Excel charting help

I generally consider myself an advanced Excel user (I can do pivot charts), but I have a spreadsheet that’s acting really weird and I can’t figure it out. Hoping someone here can help me. I have Excel 2011 for Macintosh.

I have a simple spreadsheet where I’m charting my weight on a weekly basis. So column A is the date on every Saturday. It starts with 9/20/2014 and ran for about six months. I have a line chart based on this and it works great… until now.

I didn’t want my chart to get wider than a printable page, so I moved the last few months up to the second date position and erased everything after that so that will continue from today. In other words, it used to be:

9/20/14, 9/27/14, 10/4/14, 10/11/14, etc. to 6/6/15 and charted accordingly

Today I changed it to this:

9/20/14, 4/25/15, 5/2/15, 5/16/15, etc. to 1/2/16

and now the chart still shows the X axis as 9/20/14, 9/27/14, 10/4/14, 1011/14, etc all the way to 1/2/16 and of course it’s all squashed in really tightly to fit that. I don’t want that. I wanted the chart to actually plot 9/20/14, and have a dip in the line to 4/25/15 but no wasted space between them. Ideas? Do I need to attach a picture to illustrate?
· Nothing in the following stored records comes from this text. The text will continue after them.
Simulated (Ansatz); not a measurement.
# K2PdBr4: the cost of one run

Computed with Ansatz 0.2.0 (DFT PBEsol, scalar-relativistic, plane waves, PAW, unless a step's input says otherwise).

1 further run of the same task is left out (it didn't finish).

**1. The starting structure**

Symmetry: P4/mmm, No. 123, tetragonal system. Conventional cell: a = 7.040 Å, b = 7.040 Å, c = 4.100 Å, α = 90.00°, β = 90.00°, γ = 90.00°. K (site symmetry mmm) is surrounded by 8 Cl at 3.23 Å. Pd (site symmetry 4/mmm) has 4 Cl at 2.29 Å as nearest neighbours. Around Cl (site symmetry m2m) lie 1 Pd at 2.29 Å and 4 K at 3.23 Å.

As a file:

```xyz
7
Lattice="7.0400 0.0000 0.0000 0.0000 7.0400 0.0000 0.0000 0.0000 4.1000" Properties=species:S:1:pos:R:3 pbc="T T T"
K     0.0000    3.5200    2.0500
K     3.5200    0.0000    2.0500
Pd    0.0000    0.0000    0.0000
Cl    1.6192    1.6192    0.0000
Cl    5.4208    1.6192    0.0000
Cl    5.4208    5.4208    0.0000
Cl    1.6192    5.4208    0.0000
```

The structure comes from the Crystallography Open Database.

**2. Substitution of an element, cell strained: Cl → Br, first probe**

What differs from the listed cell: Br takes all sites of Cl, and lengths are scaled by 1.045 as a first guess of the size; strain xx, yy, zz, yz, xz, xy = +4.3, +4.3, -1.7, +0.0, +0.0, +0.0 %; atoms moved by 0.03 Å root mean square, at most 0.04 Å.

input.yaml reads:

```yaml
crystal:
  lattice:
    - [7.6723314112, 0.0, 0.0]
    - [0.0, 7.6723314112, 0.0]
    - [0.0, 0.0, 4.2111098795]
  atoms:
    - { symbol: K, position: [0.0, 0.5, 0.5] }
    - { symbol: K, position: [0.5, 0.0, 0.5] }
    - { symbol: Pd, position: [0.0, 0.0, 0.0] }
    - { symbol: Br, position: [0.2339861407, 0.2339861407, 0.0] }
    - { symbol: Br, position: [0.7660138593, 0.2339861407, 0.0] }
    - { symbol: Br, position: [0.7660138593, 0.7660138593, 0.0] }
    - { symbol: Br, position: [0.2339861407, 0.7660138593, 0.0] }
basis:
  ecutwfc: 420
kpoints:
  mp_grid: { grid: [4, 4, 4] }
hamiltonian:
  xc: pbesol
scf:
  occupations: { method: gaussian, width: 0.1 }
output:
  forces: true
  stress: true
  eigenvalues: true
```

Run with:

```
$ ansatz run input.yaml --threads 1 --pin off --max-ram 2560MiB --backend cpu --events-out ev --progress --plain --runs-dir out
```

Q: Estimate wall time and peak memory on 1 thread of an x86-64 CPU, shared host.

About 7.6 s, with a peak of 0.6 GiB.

If I understand you correctly the problem is this:

If you try to plot a chart in excel with dates - let’s say for a while year 1/1 - 12-31 and you only have the data for all of January and all of December - excel will take these 62 data points and plot them out as 365 data points with nothing in March - November and make the graph look stupid as it looks like you weigh zero pounds in those missing data points (plus only 1/6th of the chart is used)

Do I understand the problem correctly.

I’m not familiar with the Mac version, but In my version of excel you can:

  1. right click on x axis with date
  2. select option for “format axis”
  3. change “axis type” from “Automatically select based on data” to “Text Axis”

The T in “Text Axis” is underlined meaning it is a shortcut, but I don’t know how to use shortcuts on Mac

Also - in cases like this - if you want to make the data more understandable by others - I will sometimes use two columns for the data - so in the example I used - I would put the weight for January in one column and the data for December in another

This works well if you have a few well designed breaks - as excel will plot those as different colors - making the graph more understandable by others - but this is of course optional.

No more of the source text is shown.